One of my favorite statements has begun to bother me: “The third time is a charm.” As a skilled practitioner of failing forward, I use the statement more times than I care to admit. I use it in my coaching as well.
Here’s my current rub. When I give someone a second chance, that’s good. We all need some grace, and we all learn more from our mistakes than our successes. Yet, when I give someone a third chance, I move into the gray area of enabling.
The rub becomes apparent as soon as I add accountability to the mix. Organizations, families, and cultures all struggle to find the balance between encouraging risk taking effort and holding people accountable for their actions.
The key for me is whether or not the mistakes trigger a change in action by the “mistaker”. If I keep doing the same thing and never self examine what caused the failure, then shame on me. As John Maxwell says, “the un-examined and un-modified life is not worth living.”
In organizations, second chances encourage risk and growth. Yet, continued chances without changes in effort lowers morale and lowers commitment to personal growth. “If Sue keeps failing and nothing happens, why should I continue to bust my butt to hit my metrics?” is a common result of third and fourth time acceptance of failures without consequences.

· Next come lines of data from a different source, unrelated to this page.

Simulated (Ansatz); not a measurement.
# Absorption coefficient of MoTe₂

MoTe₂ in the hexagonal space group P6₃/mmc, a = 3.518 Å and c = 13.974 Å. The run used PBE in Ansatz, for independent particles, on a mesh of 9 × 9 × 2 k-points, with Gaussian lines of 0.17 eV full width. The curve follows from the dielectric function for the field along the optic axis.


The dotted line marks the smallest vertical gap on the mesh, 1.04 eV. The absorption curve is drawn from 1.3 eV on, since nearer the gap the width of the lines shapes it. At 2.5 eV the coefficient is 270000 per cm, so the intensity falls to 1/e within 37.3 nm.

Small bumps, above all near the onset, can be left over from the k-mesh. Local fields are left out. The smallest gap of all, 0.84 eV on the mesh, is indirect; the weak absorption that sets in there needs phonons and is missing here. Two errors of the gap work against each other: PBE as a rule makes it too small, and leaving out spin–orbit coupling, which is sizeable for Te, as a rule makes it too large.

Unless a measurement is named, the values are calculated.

Since the best thing that ever happened to my career was getting fired for making repeated mistakes, I know that holding people accountable for their commitments is truly better for a person who is not meeting his or her goals or commitments.
The key is how it’s done. A culture that combines commitments, accountability, and grace is hard to beat. A culture that lacks all three rarely thrives and survives.
The third time can be a charm, but only if it’s different from the second or first time.